For many Americans who are poor, life is a long road of one tribulation after another. It is not just the difficulty of acquiring food. A low-income American must in addition struggle to find adequate housing, appropriate health care, and affordable transportation, let alone more ephemeral goods such as a safe neighborhood, equal rights before the law, and the fundamental decency and respect that every one of us deserves as a human being.
Indeed, for many low-income Americans, access to enough food may not be the worst of that long list of tribulations. The real retail consumer price of food is lower in the contemporary United States than it is in other countries or at other times in our own history. The federal government serves low-income Americans with a national entitlement program for food, whereas there is no such national entitlement program for housing or other important and expensive basic needs.
I appreciate the spirit of the recent much-publicized effort of Oregon Governor Ted Kulongoski to practice living on a tight budget, even as I must with a sigh quibble about the details. Kulongoski is trying to live on a food budget of $21 per week, which is described in an Associated Press article by Julia Silverman as "the same amount that the state's average food stamp recipient spends weekly on groceries." But the federal food stamp benefit is designed around a food budget of $155 monthly for a single person or $518 for a family of four. That is equivalent to $30 or $35 per week per person.

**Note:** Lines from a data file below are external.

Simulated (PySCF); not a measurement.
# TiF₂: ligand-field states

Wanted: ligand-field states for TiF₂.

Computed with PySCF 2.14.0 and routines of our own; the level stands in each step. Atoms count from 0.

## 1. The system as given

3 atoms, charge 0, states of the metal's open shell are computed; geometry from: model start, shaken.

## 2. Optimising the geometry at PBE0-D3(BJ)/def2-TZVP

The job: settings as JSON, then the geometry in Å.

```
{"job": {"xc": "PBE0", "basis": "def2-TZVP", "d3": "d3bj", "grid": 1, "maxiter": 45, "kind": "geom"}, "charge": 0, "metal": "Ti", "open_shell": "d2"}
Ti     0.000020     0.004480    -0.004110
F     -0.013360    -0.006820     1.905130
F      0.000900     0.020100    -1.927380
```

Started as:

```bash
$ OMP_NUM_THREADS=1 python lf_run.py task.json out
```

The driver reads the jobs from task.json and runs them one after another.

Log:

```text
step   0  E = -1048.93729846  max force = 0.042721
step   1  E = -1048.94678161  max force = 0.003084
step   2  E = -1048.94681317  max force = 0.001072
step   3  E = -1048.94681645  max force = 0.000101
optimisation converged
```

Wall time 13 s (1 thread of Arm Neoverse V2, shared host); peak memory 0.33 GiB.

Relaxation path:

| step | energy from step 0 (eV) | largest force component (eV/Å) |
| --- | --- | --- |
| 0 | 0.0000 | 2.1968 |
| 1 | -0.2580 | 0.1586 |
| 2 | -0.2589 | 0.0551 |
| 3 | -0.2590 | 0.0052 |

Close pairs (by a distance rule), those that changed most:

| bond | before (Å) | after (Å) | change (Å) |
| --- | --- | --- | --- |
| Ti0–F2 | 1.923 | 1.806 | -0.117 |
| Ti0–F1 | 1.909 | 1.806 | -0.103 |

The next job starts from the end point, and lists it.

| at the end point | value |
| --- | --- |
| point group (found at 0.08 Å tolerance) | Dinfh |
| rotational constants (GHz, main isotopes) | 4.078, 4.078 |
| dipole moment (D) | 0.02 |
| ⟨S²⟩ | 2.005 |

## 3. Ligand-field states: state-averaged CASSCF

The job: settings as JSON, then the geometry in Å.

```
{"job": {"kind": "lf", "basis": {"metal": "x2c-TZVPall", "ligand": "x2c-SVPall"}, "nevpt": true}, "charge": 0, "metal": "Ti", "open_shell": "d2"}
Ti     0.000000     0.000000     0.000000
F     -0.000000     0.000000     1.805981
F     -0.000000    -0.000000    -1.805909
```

Kulongoski's much lower figure comes from the average food stamp benefit. The food stamp benefit formula provides the highest benefit amount to those with the least cash income, and lower benefit amounts to those with more cash income, so nobody -- even in government -- expects anybody to be able to afford enough food on the average food stamp benefit. The average amount that recipients spend on groceries, and the average amount that the Food Stamp Program is designed to support in the participant's budget, are both higher.
It's not an entirely harmless error. Some advocates for low-income Americans have been pushing hard for an increase in the food stamp benefit. But whose benefits should be increased? Should it be the destitute mother of three children, who currently has $518 monthly in food benefits but barely a dollar of cash income? Why doesn't somebody ask her whether she wants more food stamps or some other more general income support? Should it be the low-income working family or retiree, who currently lives at 130% of the poverty line? Certainly, such people don't get very generous food stamp benefits, but where is the progressivity in raising federal assistance for them without increasing cash income for the mother of three?
As a publicity event based on a misdiagnosis of the tribulations that low-income Americans face, the Oregon governor's exercise provides an unnecessary target for heartless critics. And perhaps it provides a reassuring picture of an easy remedy -- more food -- when we really have a bigger challenge to face in renewing our commitment to addressing poverty and offering equal economic opportunities to all Americans. That agenda starts with education reform and funding (such as this initiative in Massachusetts and similar efforts at the federal level). But, even in the food stamp policy arena, several priorities precede an increase in the benefit amount for current participants: increased outreach, program simplification, continued reductions in the paperwork burden of participating, improving the program's effectiveness in influencing nutrition quality and reducing hunger, and -- if there is an increase in the maximum benefit -- increasing the flexibility for participants to spend those resources on all of their basic needs as they see fit.